I am working with the function varImp().
I fit a tree, and then use varImp() to see which variables are most important. I would like to extract the most important variable names from the output of varImp(). But the output appears to be a list and there is no way to get the variable names, only the numerical weights of how important the variables are.

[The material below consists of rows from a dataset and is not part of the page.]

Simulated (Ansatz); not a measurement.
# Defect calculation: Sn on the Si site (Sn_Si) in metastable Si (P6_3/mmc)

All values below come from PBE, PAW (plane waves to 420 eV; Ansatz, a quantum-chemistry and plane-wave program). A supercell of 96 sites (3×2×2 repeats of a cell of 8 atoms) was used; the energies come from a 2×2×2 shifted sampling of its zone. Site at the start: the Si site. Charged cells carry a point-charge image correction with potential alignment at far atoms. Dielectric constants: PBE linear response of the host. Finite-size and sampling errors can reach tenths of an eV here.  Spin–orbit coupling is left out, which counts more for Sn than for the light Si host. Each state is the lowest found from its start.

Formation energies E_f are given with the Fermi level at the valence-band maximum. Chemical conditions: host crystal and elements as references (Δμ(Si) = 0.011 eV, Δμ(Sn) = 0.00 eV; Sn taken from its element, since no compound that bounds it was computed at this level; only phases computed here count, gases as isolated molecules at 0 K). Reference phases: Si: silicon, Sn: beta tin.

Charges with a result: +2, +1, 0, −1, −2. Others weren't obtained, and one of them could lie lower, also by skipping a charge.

I have tried converting the output to a data frame and also using names() but neither allows me to get the important variable names.
Here's an example:
> # Sample data
> head(Orthodont)
Grouped Data: distance ~ age | Subject
distance age Subject Sex
1 26.0 8 M01 Male
2 25.0 10 M01 Male
3 29.0 12 M01 Male
4 31.0 14 M01 Male
5 21.5 8 M02 Male
6 22.5 10 M02 Male
> sample_tree <- rpart(distance ~ ., data = Orthodont)
> varImp(sample_tree)
Overall
age 1.1178243
Sex 0.5457834
Subject 2.8446154
> names(varImp(sample_tree))
[1] "Overall"
> as.data.frame(varImp(sample_tree))
Overall
age 1.1178243
Sex 0.5457834
Subject 2.8446154
> # What I want are the names of the two most important variables.
The names you're looking for are in the rownames() of the object.
imp <- varImp(sample_tree)
rownames(imp)[order(imp$Overall, decreasing=TRUE)]
Output:
[1] "Sex" "age" "Subject"
So the two most important variables, according to these scores, are:
rownames(imp)[order(imp$Overall, decreasing=TRUE)[1:2]]
Which gives:
[1] "Sex" "age"